The previous long day of travel finally hit home and this morning we slept in until almost 10am. Given that we have missed any sort of breakfast we decide that we should just get moving and find some early lunch along the road.
We have decided to catch the local bus again and ride out to the north-west corner of Penang Island (Pulau Penang) and go to the Penang National Park. The west side of the island is mostly all mountainous, including the area that we were in last night at Penang Hill, and roughly the top quarter is a protected park area. Thinking there will be some interesting views, and that the air might get a little more clear out from the main part of the city we set that as our destination and head off for the bus station.
Having missed breakfast we are a little hungry, but the road we are walking along does not seem to have a lot of options available for a regular sit-down meal. Every once in a while we see a large open, semi-covered area that looks sort of like a North American beer garden but with some sort of food service inside. After walking past a few of these places hanger starts to win out, and we decide to go into the next one we see.
The food service is sort of like what you might expect at the mall (altho not as fancy of course) with a number of different dishes of food. The bad news is that most of the people working here do not speak very good english and none of the food is marked as to what it is, so it is Russian Roulette of food. After a bit of gesturing with the staff we think that the process is to load up a plate and take it to the front where they charge you by volume – on that premise I think I should try a little bit of anything that looks tasty so that I will know what to have or not to have next time. It turns out that it works different than that – you are charged by the number of different items you have on your plate, so I have lined myself up with a sampler plate that is a little pricy by SE Asia terms. As it turns out, most of the food is fairly tasty, sadly however we still don’t know what the tasty items are actually called so the next meal is bound to be hit and miss also 🙂
After lunch we find our way to the central bus station, with the help of a few friendly locals, to make our way out to the national park. I was initially quite impressed with the bus system here – there were lots of busses, and they did not look like hand-me-downs from some other country, but I was fully unprepared for the central bus station. The Komtar station is where every public bus in Penang converges right in the middle of downtown, and it is here where the chaos begins. There are hundreds of people here all waiting for buses, and of course people arriving all the time to change buses, etc. The boarding process can only be described as a scrum of starving people lunging forward for a single meal! The sea of people surges forward to the open door until a security guy jumps in once the bus is packed to the rafters so that the driver can close the door. It takes us two rounds of this to finally manage to get in the right place in the scrum to get carried forward to the door by the rest of the mass.
The bus is so jammed full of people that the driver does not even stop along most of the first half of the route unless someone is getting off. In the rare place where we do stop many people just look in the window at the crowd of people and wave the bus off. By the time we reach the half way point in the route enough people have gotten off that while it is still standing room only, you do not have to get a pre-nuptial agreement from the person joined to you at the hip. By the time we get to the national park about an hour later we are I think the only people left on the bus…
Perhaps it is because it is Ramadan here, or maybe it is getting late in the day, but there are hardly any people at the park – which I guess it is nice for us to mostly have the place to ourselves! We do a little looking around and decide that we are going to take about a 2 hour hike across the corner of the park and then have hired a boatman to meet us on a beach on the opposite side for the return trip at around sunset.
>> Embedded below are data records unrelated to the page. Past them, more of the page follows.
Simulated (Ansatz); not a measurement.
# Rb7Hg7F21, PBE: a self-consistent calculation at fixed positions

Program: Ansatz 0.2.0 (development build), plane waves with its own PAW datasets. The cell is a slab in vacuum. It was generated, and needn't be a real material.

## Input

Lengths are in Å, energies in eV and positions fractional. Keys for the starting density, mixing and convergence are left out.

The first part of the hike is quite nice – the trail is well built and we are walking along the coast so we have some nice views of the sea. There is a jungle canopy walk – basically a bunch of walkways / rope bridges hung up in the trees – that you can do a bit inland and we had purchased some tickets for that before we started out (this is the only thing that costs money in the whole park). We start to head inland to the canopy walk and the terrain starts to get a bit more rugged and the quality of the trail starts to drop off a bit, still quite good, but a noticeable change from the costal trail.
The canopy walk is about 5 or 6 sections of overhead bridges that criss-cross the jungle about 60 feet above the jungle floor. The walk is interesting, but given the zip-line adventures we have done it pales a bit in comparison. We are not disappointed as the tickets were not at all expensive, and it was something we have not done before so worth the stop.

Back to the jungle floor we start the real part of our hike, up and over a ridge and onward to the beach on the other side. It is here however that the trail deteriorates even further and is really just a path at best now. We have about 3km to go through the jungle and the vertical rise is about 400 meters so this is now becoming a fairly serious workout. Of course there is no breeze in the jungle, and no cold drink stations, so I am now measuring my progress in pints of sweat per meter traveled!

After about an hour we get to a point where the trail converges with another trail so we know we are not fully lost, and shortly after that we reach the summit of the ridge, so it is now mostly all downhill from here. This is a good thing because I am not sure how Mrs. Columbus would have carried me out of the jungle without her sherpa gear to carry me on!
The trail down the backside of the ridge to the beach is no great shakes either, but it is downhill so as long as you watch your footing it is a lot less exertion. Of course to add insult to injury at one point we spot a local guy who is jogging the trail up from the beach!?!
We finally make it to the beach and it is actually quite nice here – many of the beaches on Penang are quite coarse sand or rocky so this one is a nice surprise. The beach is called Turtle Beach because supposedly this is where the sea turtles come to lay their eggs, but in addition to the lack of other people around there is no sign of any turtles here either. We decide to just sit on the beach and take in the tranquility until 6pm when our boat is supposed to meet us for the return trip to the park entrance.

6pm soon comes and goes, and by about 6:30 Mrs. Columbus and I are starting to look at each other with that ‘now what’ look, as we know that the trip back through the jungle will take longer than the sun is going to be around for and the trail would be a disaster in the pitch black. We are just coming to the conclusion that being stranded on the beach will be better than lost in the jungle when we see a boat coming in from the distance. It turns out that Malaysians are often late (we are informed of this by another Malaysian), and this is indeed our boat, but the driver had a chance to take another customer to another beach so he is running behind.
Rescued from being castaways, Mrs. Columbus and I no longer have to worry about eating coconuts and making grass skirts, and we can enjoy the nice boat ride back to the pier. After the hike we are really tired, and I am ready for a nap, but we need to wait for the bus to go back to town, so we sit down at a street-side restaurant for dinner while we wait. We get back to our room sometime after 9pm and it is the end of another long but enjoyable day.